Fletcher James Cox

February 12, 2026

A Few Right Words

I caught up with a young guy who recently moved here and joined our church. He was part of our church in Yokohama, learning a lot in leadership there, and wants to continue in that path here. Great young guy, Japanese, bilingual, self-motivated and self-learning. We're really blessed to have him here. 

We talked about opportunities for him to continue to grow and how he can help carry the vision for our church in Fukuoka. Some things I'd like him to try. Some things he would like to try or bring from Yokohama. And it was a great conversation overall. But I think the most impactful part for him was probably in the last 10mins, with a few right words at the right time. What were those words for this conversation?

Celebrate the ones and twos.

Real simple. Something we talk about a lot as leaders and pastors in Lifehouse. That we should celebrate every one and two that comes for the first time. That makes a decision to change the direction of their life to follow Jesus. That takes a step closer to community and God. And really important when you are starting something new. Because every one is a person's life. Every one matters to God. But in the pursuit of the big visions we can have...one can seem small. When you compare to others in different situations, bigger teams and communities that have already built a big foundation, one can seem disappointing. One can seem insignificant. 

But one is a lot. One is big. One is significant. Without the one, you don't get to two. If you can't be faithful to care for one, you can't be trusted with more than that. And when you realise the effort it takes for the one, you better celebrate it - otherwise you won't have the joy to keep going, it'll just be grind grind grind. 
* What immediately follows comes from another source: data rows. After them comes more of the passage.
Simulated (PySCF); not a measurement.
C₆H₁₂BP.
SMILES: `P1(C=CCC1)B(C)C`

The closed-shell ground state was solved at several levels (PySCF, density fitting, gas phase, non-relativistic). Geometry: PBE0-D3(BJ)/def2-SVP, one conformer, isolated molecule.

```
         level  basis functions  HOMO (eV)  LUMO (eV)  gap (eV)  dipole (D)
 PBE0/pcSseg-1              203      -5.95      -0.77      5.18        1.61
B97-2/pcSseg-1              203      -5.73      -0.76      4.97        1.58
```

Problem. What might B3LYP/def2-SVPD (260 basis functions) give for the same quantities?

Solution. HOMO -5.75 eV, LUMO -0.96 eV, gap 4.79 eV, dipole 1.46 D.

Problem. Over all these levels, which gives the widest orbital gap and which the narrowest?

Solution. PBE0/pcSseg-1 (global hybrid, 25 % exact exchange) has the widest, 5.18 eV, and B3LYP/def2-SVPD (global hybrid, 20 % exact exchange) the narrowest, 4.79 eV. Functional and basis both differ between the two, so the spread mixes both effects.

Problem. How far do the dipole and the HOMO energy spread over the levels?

Why were these the most impactful? Because part of what I'm asking him to do is to start something from pretty-much nothing. Trying things that he hasn't really done before. That are going to be out of his comfort zone. And I could see the scale of that was getting a bit daunting. He was up for the challenge, but the size of it was bigger than he thought it would be because I pointed out the difference between doing what they are able to do in Yokohama now compared to what they could  and had to do when they were at the same stage as us. But those few words, celebrate the ones and the twos, that reframed his perspective. Now one or two isn't going to be a lot of work that was disappointing because we didn't get five or six. It's going to be a celebration of the work that was done. The potential of lives changed. And that as the ones and twos come in, it will build to threes and fours, and fives, and tens. A few right words make all the difference.